Posted in Operations and Supply Chain Terms, Total Reads: 306
Rationing is defined as the process of controlled distribution of scanty goods, resources and services. It can also be termed as an artificial restriction on the demand. This process essentially controls the amount of allowed portion of resources which are available or are distributed to anyone at a particular time or on a particular day.
The process of rationing is most commonly carried out in cases where there is a requirement to keep the prices of the products well below the equilibrium price determined by the process of supply and demand in a free market. Thus, it is a complementary process to price controls. For example: Rationing was carried out during the energy crisis of 1973 when the prices were rising in various countries. Here, the rationing of gasoline was carried out during this period.
Price of a product or commodity is set lower than the price set by the market due to the shortage of these goods, which can drive the price of the product very high. High prices, especially in cases of essential commodities necessary for survival are highly undesirable when considered with respect to the bottom of the pyramid, which will not be able to afford these high prices. But another theory by traditional economists also says that the high prices can facilitate the process of reduction of waste of the scarce resource. At the same time, it also provides the incentive for enhanced levels of production.

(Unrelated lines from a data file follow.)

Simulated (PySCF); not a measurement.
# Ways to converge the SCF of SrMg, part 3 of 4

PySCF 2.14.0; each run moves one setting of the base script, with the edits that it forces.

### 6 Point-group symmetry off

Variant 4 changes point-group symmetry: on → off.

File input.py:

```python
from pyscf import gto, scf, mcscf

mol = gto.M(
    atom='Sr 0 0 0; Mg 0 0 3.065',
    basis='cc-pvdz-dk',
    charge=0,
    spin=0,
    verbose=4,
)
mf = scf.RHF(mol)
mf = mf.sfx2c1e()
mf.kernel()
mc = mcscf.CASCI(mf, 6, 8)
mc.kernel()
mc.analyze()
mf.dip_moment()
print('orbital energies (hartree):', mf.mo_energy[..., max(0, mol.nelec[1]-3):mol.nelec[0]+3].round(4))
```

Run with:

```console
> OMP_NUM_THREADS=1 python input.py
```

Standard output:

Rationing can also be carried out using non-price rationing. One of the ways to carry it out is through ration stamps. Another way to carry out rationing is through queues. This can be seen in amusement parks, where the person as to pay a price to get in the amusement park but is not required pay any separate price to enjoy the rides. Another good example of same is the absence of road pricing. In these cases, the access to roads is rationed on first come first serve basis, leading to congestion.